TV or not TV… ?
A quote from Shakespeare I think, but the basic idea behind it is that a dark hour is upon us. The Writers Guild of America is going to strike, immediately. At stake is a slightly higher portion of DVD (from 4 cents per disc to 8 cents) and new (online) media sales. A total amount of under $100 million a year (divided over some 12.000 writers), that the industry is not willing to budge on (earning $24.4 billion last year alone on domestic DVD sales, so we’re talking about a total of less than %1).
Last time this happened was in 1988 (a 22 week duration), and it left me scarred. For instance, Star Trek: The Next Generation has a 2 month season premiere delay, and produced The Child (a recycled script from ST: Phase II) and the most horrible episode ever in Star Trek history, flashback clip show Shades of Gray. So deservingly, the industry lost an estimated $500 million income (less advertisement sold, 10% declined viewership). And I wasn’t a savvy TV watcher back then anyway.
But now that I am, the direct impact will be:
– Immediately, no more late night shows. Colbert, Jay, Conan, they’ll be off the air, as late night shows depend the most on writers.
– Soon, no more sitcoms, as they rely a lot on on-set rewrites.
– No nicely finished TV seasons. Most shows have some 5 episodes in the post production pipeline, and maybe a few scripts ready to shoot. But come Jan/Feb 2008, it’s bye bye scripted television, hello news, game and reality shows.
– Canceled new running shows. Good shows with low ratings will never get a chance to grow into surprise hit shows.
– Canceled new upcoming shows. Heroes: Origin seems to be a victim already, put on indefinite hold before scripts have been written (but promised to advertisers a few months ago, to lure in advertisement money for a mid 2008 launch)
– If the strike takes long enough, say goodbye to pilot season. Next year will run on current shows, including the horrible ones that should’ve been axed.
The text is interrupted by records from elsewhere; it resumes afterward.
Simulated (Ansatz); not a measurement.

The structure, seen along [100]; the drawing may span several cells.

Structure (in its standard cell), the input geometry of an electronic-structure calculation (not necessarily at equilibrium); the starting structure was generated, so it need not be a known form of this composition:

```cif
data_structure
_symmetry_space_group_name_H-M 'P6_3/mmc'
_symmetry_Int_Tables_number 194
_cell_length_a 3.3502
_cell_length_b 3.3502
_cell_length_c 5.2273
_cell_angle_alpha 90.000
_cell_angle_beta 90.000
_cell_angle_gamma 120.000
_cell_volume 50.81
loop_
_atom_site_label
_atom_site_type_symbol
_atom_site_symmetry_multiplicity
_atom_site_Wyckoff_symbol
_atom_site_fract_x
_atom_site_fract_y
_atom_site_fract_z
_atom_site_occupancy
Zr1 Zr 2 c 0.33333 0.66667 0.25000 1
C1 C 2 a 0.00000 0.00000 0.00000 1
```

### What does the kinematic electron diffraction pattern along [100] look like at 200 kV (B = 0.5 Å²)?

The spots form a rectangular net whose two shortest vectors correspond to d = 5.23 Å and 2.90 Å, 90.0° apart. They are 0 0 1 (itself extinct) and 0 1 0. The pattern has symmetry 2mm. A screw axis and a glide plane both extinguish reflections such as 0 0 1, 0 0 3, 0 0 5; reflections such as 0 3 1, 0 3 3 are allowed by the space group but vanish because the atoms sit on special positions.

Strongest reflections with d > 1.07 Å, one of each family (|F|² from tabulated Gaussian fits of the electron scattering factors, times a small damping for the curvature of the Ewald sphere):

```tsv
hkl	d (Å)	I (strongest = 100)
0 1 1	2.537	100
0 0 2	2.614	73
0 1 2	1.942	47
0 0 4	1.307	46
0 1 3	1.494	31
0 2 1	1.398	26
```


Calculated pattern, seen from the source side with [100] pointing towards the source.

Are you as scared as I am ?
Update: It was unclear what multitalented actors/writers/producers/directors would do during the strike (since their added SGA/DGA allegiance), but big names like J.J. Abrams, James L. Brooks and Tina Fey joined the picket lines, while stars like Jay Leno and Julia Louis-Dreyfus showed up for support.
Update2: Next victim: 24. No 7th season for this TV season (about 1/3 filmed though). Fox bets on safe and moves it to the next TV season.